“Dispatches” by Michael Herr
As part of my post-Tree of Smoke reading on Vietnam, Dispatches was recommended by trusted pen pals Kate and Duff. Herr was a writer for Esquire in his mid-20s when he went to cover the Vietnam war in the late 1960’s. He spent most of his time with marine soldiers on the ground, or “grunts” and his respect and affection for them is palpable. The feeling was mostly, but not always, mutual:
…another of the war’s dark revelations. They weren’t judging me, they weren’t reproaching me, they didn’t even mind me, in any personal way. They only hated me, hated me the way you’d hate any hopeless fool who would put himself through this thing when he had choices, any fool who had no more need of his life than to play with it in this way.
Herr’s prose is poetic, and often trippy, reflecting both the insanity of the war, and the drugs many took to help get through it. He often uses second-person address to draw the reader in:
It seemed the least of the war’s contradictions that to lose your worst sense of American shame you had to leave the Dial Soapers in Saigon and a hundred headquarters who spoke goodworks and killed nobody themselves, and go out to the grungy men in the jungle who talked bloody murder and killed people all the time.

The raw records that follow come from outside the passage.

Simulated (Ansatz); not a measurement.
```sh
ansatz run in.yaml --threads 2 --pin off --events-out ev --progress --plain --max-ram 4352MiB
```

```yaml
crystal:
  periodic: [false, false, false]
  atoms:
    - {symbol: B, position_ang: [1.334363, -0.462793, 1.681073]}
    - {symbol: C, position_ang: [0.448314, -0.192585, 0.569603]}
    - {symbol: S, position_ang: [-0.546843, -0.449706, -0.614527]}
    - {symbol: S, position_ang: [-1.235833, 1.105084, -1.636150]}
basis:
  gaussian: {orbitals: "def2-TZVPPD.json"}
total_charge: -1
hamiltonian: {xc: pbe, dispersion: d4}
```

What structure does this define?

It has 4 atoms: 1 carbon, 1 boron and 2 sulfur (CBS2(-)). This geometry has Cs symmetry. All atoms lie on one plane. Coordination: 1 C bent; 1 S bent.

It’s an interesting counterpart to Tim O’Brien’s Things They Carried. Herr was older and had a different vantage point, and Dispatches is labeled military history, not fiction. There are also some significant differences in the Army and Marine soldiers, according each to their author. The books are different, but the same. They’re often tragic and wrenching, but redeemed, perhaps, by the telling of other’s stories to show the brute stupidity of war. They are still frighteningly relevant today, and probably timeless.
June 27th, 2008 at 2:57 pm
I’m glad you enjoyed it–I still have The Quiet American on the shelf, waiting for me. However, cries of “MOM! Come HERE!” mean that’s all I have to say for now.